Dam Collapse: Chronicle of a Disaster Foretold
The horrific collapse of a dam owned by Brazilian mining giant Vale – with the death toll likely to reach the hundreds and widespread environmental damage – highlights a mix of failed government oversight and laws that favor mining interests over public safety.
Joao Vitor Xavier, a legislator in mineral-rich Minas Gerais state, had been warning of such a calamity since late 2015, when another so-called upstream dam co-owned by Vale failed, killing 19 people.
While authorities vowed action at the time, Xavier’s proposed state law banning upstream dams withered in the legislature. Mining companies didn’t join the debate. “They thought it was easier to sink the bill,” he says.
Other proposed legislation – at both state and national levels – failed. Instead of hiring more dam inspectors, the government slashed budgets. In Minas Gerais, four federal inspectors police more than 400 dams.
Chief Executive Officer Fabio Schvartsman says Vale will close upstream dams. And unlike some prior leaders who shirked disaster scenes, new President Jair Bolsonaro, a former Army captain, was at the site of the tragedy within 24 hours.
But Xavier remains haunted by his past warnings. For him, neither catastrophe had to happen.
Swing state woes | President Donald Trump heralded a $10 billion Foxconn factory in Wisconsin as proof of his job-creation abilities. But fresh uncertainty about the plan could dent his hopes of winning a key state in his re-election bid. The Taiwan-based company now says it will shift the campus’s focus from manufacturing to research, a move that could fuel criticism of a project that’s already unpopular over subsidies the state has provided.

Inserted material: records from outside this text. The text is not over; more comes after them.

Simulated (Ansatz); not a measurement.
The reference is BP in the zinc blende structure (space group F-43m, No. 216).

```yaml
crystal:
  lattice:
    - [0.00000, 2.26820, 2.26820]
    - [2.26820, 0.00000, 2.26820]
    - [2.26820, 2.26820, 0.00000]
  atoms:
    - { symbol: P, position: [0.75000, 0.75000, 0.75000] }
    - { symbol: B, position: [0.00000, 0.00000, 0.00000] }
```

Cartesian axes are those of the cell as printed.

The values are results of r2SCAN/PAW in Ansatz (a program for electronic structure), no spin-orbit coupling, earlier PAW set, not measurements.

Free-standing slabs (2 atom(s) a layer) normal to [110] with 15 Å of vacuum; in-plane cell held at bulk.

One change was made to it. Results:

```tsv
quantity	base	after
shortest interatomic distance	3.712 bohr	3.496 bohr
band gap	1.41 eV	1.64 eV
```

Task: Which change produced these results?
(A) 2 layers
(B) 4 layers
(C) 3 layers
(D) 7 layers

Holy temple | Indian Prime Minister Narendra Modi is leaning heavily on Hindu nationalism as an election draws near, hoping promises to build a controversial temple will overshadow unfulfilled pledges to generate jobs. But as Iain Marlow and Bibhudatta Pradhan report, religious issues can only take the ruling party so far with voters in the rural heartland.
Conflict squabble | The Treasury is disputing Democrats’ suggestions that Secretary Steven Mnuchin lifted sanctions on three firms tied to Russian billionaire Oleg Deripaska because of business ties to an associate of the oligarch. Mnuchin’s finances — he's one of the richest men to lead the Treasury — are under new scrutiny now the Democrats have a House majority. At the same time, Jennifer Jacobs, Andrew Mayeda and Saleha Mohsin report Trump interviewed Heidi Cruz for World Bank president but won't offer the job to the Goldman Sachs executive and wife of Texas Senator Ted Cruz.
Insecurity state | Chinese President Xi Jinping has been perfecting a system of political control that’s the envy of autocrats around the world. This year it could be put to the test as an economic slowdown stokes fears of social unrest. Still, Xi is getting some unlikely support from corporate America, with more than 200 trade associations calling for an end to Trump’s trade war with China.
Uncomfortable conversation | After four months of wrangling, Sweden finally has a government via a cobbled four-party alliance. But as Amanda Billner and Rodney Jefferson write, the result merely papers over the discontent that’s been eating away at Swedish liberalism since the start of the Syrian refugee crisis. An influx of migrants has stretched social services to near the breaking point — a situation the governing agreement fails to address.
What to Watch
- Trump meets Chinese Vice Premier Liu He at the White House this afternoon. Liu is in town for trade talks.
- Senate Democratic Leader Chuck Schumer is urging intelligence officials to “stage an intervention” with Trump after the president chided them as “extremely passive and naive.”
- The European Union is prepared to take Brexit down to a last-minute, high-stakes summit rather than cave into U.K. Prime Minister Theresa May’s demands over the next few weeks, diplomats say.
And finally...Venezuela is home to rich gold deposits and holds billions of dollars of foreign reserves in gold bars in the central bank’s vaults. As President Nicolas Maduro comes under pressure to resign and as the U.S. sanctions crude exports, the question is — how much is there? While crude is by far Venezuela’s largest export, refined oil and gold are key sources of revenue. Lawmaker Jose Guerra set off a social media storm this week with claims a Russian plane was in Caracas to spirit away 20 tons of the yellow metal.
©2019 Bloomberg L.P.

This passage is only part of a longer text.